February 27, 2018 at 10:54 am

Saudi billionaire, Maan Al-Sanea [Twitter]

Saudi authorities are preparing to auction billions of dollars of real estate and cars belonging to billionaire Maan Al-Sanea.

Al-Sanea was arrested on 18 October last year following a decree by Saudi Crown Prince Mohammed Bin Salman, weeks before a wide scale “anti-corruption” purge saw hundreds of princes and officials detained and locked up in the Ritz-Carlton hotel.

Most have been released after being exonerated or agreeing to give the state money, assets or real estate.

The Al-Sanea case is separate from the main anti-graft campaign. The businessman – who was ranked one of the world’s 100 richest people by Forbes magazine in 2007- was detained by authorities for unpaid debt dating back to 2009.

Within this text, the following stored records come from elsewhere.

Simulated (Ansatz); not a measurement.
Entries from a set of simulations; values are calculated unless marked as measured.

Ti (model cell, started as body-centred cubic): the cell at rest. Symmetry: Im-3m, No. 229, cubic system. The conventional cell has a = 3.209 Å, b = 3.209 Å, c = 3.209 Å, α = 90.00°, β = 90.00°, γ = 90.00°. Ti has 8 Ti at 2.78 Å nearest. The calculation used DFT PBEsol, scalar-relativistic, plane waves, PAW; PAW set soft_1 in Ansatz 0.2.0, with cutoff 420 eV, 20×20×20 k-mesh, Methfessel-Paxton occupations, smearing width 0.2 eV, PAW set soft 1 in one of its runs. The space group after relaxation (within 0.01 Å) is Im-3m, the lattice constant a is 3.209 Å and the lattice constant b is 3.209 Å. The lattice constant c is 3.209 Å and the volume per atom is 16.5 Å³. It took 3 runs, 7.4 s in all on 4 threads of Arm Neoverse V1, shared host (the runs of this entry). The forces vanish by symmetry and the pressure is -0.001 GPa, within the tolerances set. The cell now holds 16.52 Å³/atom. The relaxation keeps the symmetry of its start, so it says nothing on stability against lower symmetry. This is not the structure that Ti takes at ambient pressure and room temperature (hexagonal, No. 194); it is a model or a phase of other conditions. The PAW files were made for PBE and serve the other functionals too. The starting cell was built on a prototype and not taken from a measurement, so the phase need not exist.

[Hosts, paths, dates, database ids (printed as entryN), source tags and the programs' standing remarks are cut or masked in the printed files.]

Creditors have spent the past nine years pursuing Saad Group, which is based in the city of Khobar in Saudi Arabia’s Eastern Province, for debt that some estimate to be between 40 billion riyals ($10.67 billion) and 60 billion riyals.

Etqaan Alliance, the consortium appointed by Saudi authorities to liquidate assets owned by Al-Sanea and the company in an effort to repay creditors, plans to begin selling the company’s assets in Saudi Arabia in the coming weeks, according to several sources familiar with the matter.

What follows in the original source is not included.